Jin Jin-young, director of cultural programs at the Charles B. Wang Center (Jin Jin-young)
Jin Jin-young, director of cultural programs at the Charles B. Wang Center (Jin Jin-young)

Jin Jin-young, director of cultural programs at the Charles B. Wang Center in New York, increasingly feels the rising popularity of Korean culture stemming from pop music, films and dramas. And that interest is spreading to Korean art amid the fast-growing Korean art market, she notes.

While there is a wealth of information about Korean pop culture, she found there are few reliable sources for global audiences looking for more information about Korean culture, history and art, whether they be publications or online contents.

“Korean art is strong, but I don’t think there are many resourceful articles or publications. They are exclusively targeted to Korean audiences, nothing is quite accessible overseas,” Jin said during an interview with The Korea Herald on Thursday in Seoul. She was in Seoul to attend the 2021 KF Assembly for Overseas Museums organized by the Korea Foundation.

The latest such resource is the English-language book “Korean Art from 1953: Collision, Innovation and Interaction” published last year by Phaidon with the lead author Chung Yeon-shim.

She also found that the few interesting storytelling-based online contents on Korean culture and art are informative but not necessarily for specialists and far from sufficient in satisfying people’s curiosity and interests.

Jin recently began creating a five-part video essay series about Korea’s modern art and culture that feature storytelling based on historical facts and explores similarities between Korean and art from other countries.

The first episode “The Story of Modern Korean Art: To Paint Unspeakable” explores Korean modern artist Lee Quede and his philosophy highlighting the year 1948, three years after Korea’s liberation from Japan and two years before the Korean War.
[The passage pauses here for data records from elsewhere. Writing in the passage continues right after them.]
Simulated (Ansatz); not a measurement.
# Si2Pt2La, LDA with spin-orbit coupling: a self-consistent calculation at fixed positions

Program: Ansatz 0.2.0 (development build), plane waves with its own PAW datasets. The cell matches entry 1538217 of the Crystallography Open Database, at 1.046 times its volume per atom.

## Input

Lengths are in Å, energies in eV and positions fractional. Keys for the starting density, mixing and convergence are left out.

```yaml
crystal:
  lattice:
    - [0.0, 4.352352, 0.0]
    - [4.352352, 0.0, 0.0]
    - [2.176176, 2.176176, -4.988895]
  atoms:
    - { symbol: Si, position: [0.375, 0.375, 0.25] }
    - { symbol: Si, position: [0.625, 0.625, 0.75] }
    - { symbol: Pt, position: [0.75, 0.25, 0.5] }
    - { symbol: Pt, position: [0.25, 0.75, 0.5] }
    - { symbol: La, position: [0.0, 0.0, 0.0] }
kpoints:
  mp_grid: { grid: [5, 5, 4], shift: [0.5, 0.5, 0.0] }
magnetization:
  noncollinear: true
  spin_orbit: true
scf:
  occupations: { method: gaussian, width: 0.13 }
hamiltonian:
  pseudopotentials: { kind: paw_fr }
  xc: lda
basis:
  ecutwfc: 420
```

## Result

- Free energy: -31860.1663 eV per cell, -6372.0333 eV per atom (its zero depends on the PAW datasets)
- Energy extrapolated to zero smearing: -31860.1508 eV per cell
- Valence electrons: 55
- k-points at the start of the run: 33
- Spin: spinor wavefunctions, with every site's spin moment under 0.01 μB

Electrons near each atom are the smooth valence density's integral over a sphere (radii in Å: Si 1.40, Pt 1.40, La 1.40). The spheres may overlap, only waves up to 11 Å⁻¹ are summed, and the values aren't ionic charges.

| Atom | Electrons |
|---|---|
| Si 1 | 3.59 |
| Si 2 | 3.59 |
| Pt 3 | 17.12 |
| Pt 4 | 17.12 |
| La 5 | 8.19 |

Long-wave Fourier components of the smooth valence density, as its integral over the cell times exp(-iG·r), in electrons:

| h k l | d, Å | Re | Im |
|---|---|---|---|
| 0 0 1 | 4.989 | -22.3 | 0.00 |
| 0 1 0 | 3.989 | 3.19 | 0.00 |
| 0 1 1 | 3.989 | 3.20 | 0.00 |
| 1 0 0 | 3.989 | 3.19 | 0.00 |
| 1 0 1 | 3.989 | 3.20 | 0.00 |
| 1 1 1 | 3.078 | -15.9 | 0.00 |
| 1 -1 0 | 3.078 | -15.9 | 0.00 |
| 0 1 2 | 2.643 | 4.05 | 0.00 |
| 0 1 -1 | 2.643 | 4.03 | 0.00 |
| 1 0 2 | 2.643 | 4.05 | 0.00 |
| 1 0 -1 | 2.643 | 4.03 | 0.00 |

In the 16-minute video essay, Jin paralleled Lee’s art world with Pablo Picasso and Armenian-American artist Arshile Gorky bringing together their paintings such as Picaso’s “Massacre in Korea,” painted in 1951, to help people outside of Korea who are not familiar with Lee’s paintings understand his work.

“I tried to show similarities between cultures because people come from different backgrounds and cultures. They need to resonate with what they know. I wanted to highlight the similarities (between) the thing I have and the thing you have, and if you find similarities, you can easily resonate to it,” she said.

The video essays will be made available on YouTube and on the website of the Charles B. Wang Center as they are completed. Upcoming contents are “Korean Art Alive: Hats Make the Korean Man,” “Korean Art Alive: Korea Meets the West” “The Story of Modern Korean Art: New Women” and “The Story of Modern Korean Art: What is Modern?”

The video essay “Korean Art Alive: Hats Make the Korean Man” will show how Koreans enjoyed wearing hats to show their social status and also as fashion statements after the so-called “haircut act” of 1895 that required men to cut their topknots, in favor of a more western hairstyle.

For the video essay about Korea’s hat culture, Jin tells the story of Korean intellectual Yu Kil-chun (1856-1914) from the late Joseon period. The story revolves around how the first Korean to study in the US left behind his traditional hat in Massachusetts.

Stressing the growing demand for informative contents on art that can be consumed by a global audience, Jin spoke about the “Lee Kun-hee donation hall” that has generated a lot of discussion in the Korean art world over the past several months. The Culture Ministry last week announced a plan to build a “donation hall” that will house all of the nearly 23,000 artworks bequeathed by the late Samsung chairman Lee Kun-hee. The new art institution is expected to open in 2027.

“I think the ‘Lee Kun-hee donation hall’ has the potential to become another landmark in Korea. But the important thing is what efforts the government will put into generating content [for the museum] and how they are going to subsidize producing knowledge and cultural memory from the modern artworks and traditional artifacts donated by Lee,” she said. 

Charles B. Wang Center (Jin Jin-young)
Charles B. Wang Center (Jin Jin-young)


Founded in 2002, the Charles B. Wang Center is located at Stony Brook University in Stony Brook, New York. The cultural center is dedicated to understanding Asian and Asian American cultures. Jin was appointed as the second director of the center in September 2013.

Jin holds a Ph.D. in Cultural Analysis and Theory from Stony Brook University and an MA in Art History from Columbia University.